Friday, May 29, 2009

Baptism...

This Sunday my hottie husband and I will be baptized. I cannot begin to fully express to you how excited we are, how important this is to us and how nervous I am (I keep having dreams where I slip under the water and I am wildly flapping my arms and legs, coming up out of the water and releasing a monstrous water belch in front of the entire congregation).

Both my hottie husband and I were baptized when we were infants. Hottie husband was raised Catholic...they believe in baptizing as an infant. The Catholic reasoning (as I understand it) behind infant baptism comes from the belief that all who depart this life without baptism, be it of water, or blood, or desire, are perpetually excluded from the vision of God.

I was baptized in the Presbyterian Church. Being baptized as an infant in the Presbyterian Church my parents were saying that they would supply the act of faith for me until a time when I can profess mature Christian faith on my own.

You may be wondering why my hottie husband and I are going to be baptized this Sunday when I just shared with you that both of us have already been baptized when we were infants! Let me share with you why...

As you know from previous posts, I just recently accepted Jesus Christ into my heart (hottie husband accepted Jesus into his heart a long time ago)! I have asked him to show me the way to a more Christ like life. I have asked his forgiveness for all my sins.

I found this verse in Romans 6 verses 3-4:

“Do you not know that all of us who have been baptized into Christ Jesus were baptized into his death? Therefore we have been buried with him by baptism into death, so that, just as Christ was raised from the dead by the glory of the Father, so we too might walk in newness of life.”


This is the meaning of baptism according to Paul.

What I get from this verse is that our salvation in Christ means that we are dying to the person we don’t want to be, and we are being given the strength to grow spiritually and emotionally through baptism.
When I think about what it means to die with Christ, I question myself about my own growth:
.

• Am I giving up my tendency to get defensive and my need to be right?
• Am I becoming more able to face the things I need to face rather than run?
• Am I needing other people’s approval less than I used to?
• Can I face up to my weaknesses and see where I need to change?
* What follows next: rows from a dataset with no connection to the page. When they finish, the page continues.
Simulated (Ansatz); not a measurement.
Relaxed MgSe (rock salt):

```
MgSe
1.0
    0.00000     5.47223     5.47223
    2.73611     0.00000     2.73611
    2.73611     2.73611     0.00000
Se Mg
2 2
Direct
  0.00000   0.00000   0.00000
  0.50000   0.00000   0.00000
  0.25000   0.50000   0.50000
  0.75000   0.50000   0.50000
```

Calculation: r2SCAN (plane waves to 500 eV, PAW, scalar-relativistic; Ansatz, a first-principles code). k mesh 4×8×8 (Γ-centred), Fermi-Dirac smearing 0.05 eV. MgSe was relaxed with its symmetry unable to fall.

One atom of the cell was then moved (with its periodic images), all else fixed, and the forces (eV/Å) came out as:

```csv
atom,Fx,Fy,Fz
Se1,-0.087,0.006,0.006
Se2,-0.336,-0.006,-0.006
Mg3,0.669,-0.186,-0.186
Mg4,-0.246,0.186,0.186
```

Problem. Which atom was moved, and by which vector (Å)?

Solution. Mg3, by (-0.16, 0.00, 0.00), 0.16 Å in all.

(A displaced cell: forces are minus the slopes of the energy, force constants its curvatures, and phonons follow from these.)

When I think of walking “in newness of life” I ask myself:


• Am I aware of my strengths and more ready to use them to serve as God guides me?
• Am I becoming more aware of God’s love for me and am I allowing his perfect love to drive out my fears?
• Do I have a deep sense of being chosen to serve God’s purposes in the world?
• Is the love of God flowing through me?


Paul said about our freedom to get on with our newness of life, “Be energetic in your life of salvation, reverent and sensitive before God. That energy is God's energy, an energy deep within you, God himself willing and working at what will give him the most pleasure” (Philippians 2:13).


Baptism means that God’s energy is working deep within us. What a beautiful ceremony!! I thank God for giving my hottie husband and I this new life in Jesus Christ!!

1 comment:

  1. Betsy...we have been talking about this in my house all week. We are excited for you guys. Tori says she wants to talk to Pastor Mark on Sunday about getting baptized. I will explain why we have talked about it so much on sunday.